MONTGOMERY (AP) — A state commission approved a move Thursday to conceal the identity of crime victims from the public in Alabama, a major change that an open government advocate called a "huge step" backward but supporters said was needed to help protect the innocent.

Members of the Alabama Criminal Justice Information Center Commission voted to move most information that could identify a crime victim from the front page of police report forms — which is routinely available to the public — to the back page, which is confidential.

Russell County Sheriff Tommy Boswell said the change was needed because most anyone with a computer can find a crime victim using the information currently available to the public: names, addresses, birth dates and Social Security numbers.

"The world has changed in the 20 years since we last did this," said Boswell, the commission chairman.

Fayette County District Attorney Chris McCool, who also supported the change, said no one chooses to be a crime victim and many people don't want their identities made public when they are victimized.

"I have a real concern that the victim's privacy be protected," said McCool, speaking on behalf of the Alabama District Attorneys Association.

The only dissenting vote came from Mike Coppage, director of the Alabama Department of Public Safety. Coppage said he feared hiding the names of crime victims would depersonalize crime by making its victims anonymous.

The head of a group that opposes government secrecy criticized the decision.

"It's just a huge step backward in terms of government openness," said Dale Harrison, chairman of the Alabama Center for Open Government.
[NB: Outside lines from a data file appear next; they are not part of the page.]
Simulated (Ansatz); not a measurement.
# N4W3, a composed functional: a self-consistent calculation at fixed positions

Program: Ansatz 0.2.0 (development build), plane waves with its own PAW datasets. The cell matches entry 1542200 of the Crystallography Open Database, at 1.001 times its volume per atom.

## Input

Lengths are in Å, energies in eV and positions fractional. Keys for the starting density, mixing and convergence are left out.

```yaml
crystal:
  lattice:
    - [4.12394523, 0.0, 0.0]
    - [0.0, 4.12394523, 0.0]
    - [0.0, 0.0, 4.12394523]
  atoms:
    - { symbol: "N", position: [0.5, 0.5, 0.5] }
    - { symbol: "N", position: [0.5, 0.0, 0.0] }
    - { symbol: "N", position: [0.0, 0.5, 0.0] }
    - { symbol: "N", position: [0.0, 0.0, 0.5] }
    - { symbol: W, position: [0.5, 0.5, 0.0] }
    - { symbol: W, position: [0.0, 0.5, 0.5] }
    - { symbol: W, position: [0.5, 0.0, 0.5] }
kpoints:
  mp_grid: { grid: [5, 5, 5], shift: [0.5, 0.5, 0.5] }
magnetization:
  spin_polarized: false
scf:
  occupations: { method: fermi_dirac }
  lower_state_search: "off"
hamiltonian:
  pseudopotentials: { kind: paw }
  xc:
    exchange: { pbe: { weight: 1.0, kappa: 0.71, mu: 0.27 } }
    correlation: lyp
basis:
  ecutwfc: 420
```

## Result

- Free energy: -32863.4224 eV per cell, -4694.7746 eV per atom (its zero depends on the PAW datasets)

The Alabama Press Association, a trade group for newspapers, also opposed the change. Executive director Felicia Mason said the move would make it more difficult for papers to report on crime in their communities.

To help ease such worries, the commission also approved an addition to a statewide police handbook stating that police "have historically released victim names and telephone numbers to credentialed members of the news media." The change "is not intended to alter that practice," the new handbook states.